Monday, October 26, 2015

Beauteous Truth

Cover image for Beauteous Truth: Faith, Reason, Literature, and Culture by Joseph Pearce, 320 pages

Beauteous Truth  is a collection of blog posts, book reviews, book introductions, interviews, and magazine essays, on a wide variety of subjects, ranging from history to philosophy to aesthetics to autobiography.  Author Pearce has written literary biographies of Solzehnitsyn, Tolkien, Lewis, Belloc, Wilde, Shakespeare, and Chesterton, focusing on the influence of Christianity generally, and Catholicism specifically, upon his subjects, so it is no surprise that questions about the relationship between Truth and Beauty, between faith and art, form the dominant theme.

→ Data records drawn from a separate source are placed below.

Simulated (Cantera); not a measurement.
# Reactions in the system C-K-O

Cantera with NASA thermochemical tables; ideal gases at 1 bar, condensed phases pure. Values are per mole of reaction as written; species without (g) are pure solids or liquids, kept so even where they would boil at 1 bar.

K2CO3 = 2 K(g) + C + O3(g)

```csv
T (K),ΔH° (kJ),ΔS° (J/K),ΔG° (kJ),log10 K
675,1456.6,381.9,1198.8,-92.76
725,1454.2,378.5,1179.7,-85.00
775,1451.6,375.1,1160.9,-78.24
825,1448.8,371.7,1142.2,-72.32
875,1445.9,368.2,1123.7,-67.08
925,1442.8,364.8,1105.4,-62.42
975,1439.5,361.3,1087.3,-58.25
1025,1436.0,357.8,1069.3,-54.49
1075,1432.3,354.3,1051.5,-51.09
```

Pearce directly targets both the modern notion of a war between faith and reason and the academic aversion to matters of morality and religion.  Following Dawson and Eliot he sees these as antithetical to the survival of culture and civilization.  The loftiness of his cause inspires a determination and combativeness that can come across as overly forceful, which is only aggravated by the inevitably somewhat repetitive (but certain things are worth repeating) nature of such a collection.  This is balanced somewhat by the structure of the book, which provides a certain thematic progression despite the components not having been initially conceived as part of a greater whole.  There is an occasional minor misstep (Weston was a renegade spiritualist in Perelandra, not a materialist as he was in Out of the Silent Planet), but on the whole Pearce's passionate arguments are strong. clear, and insightful.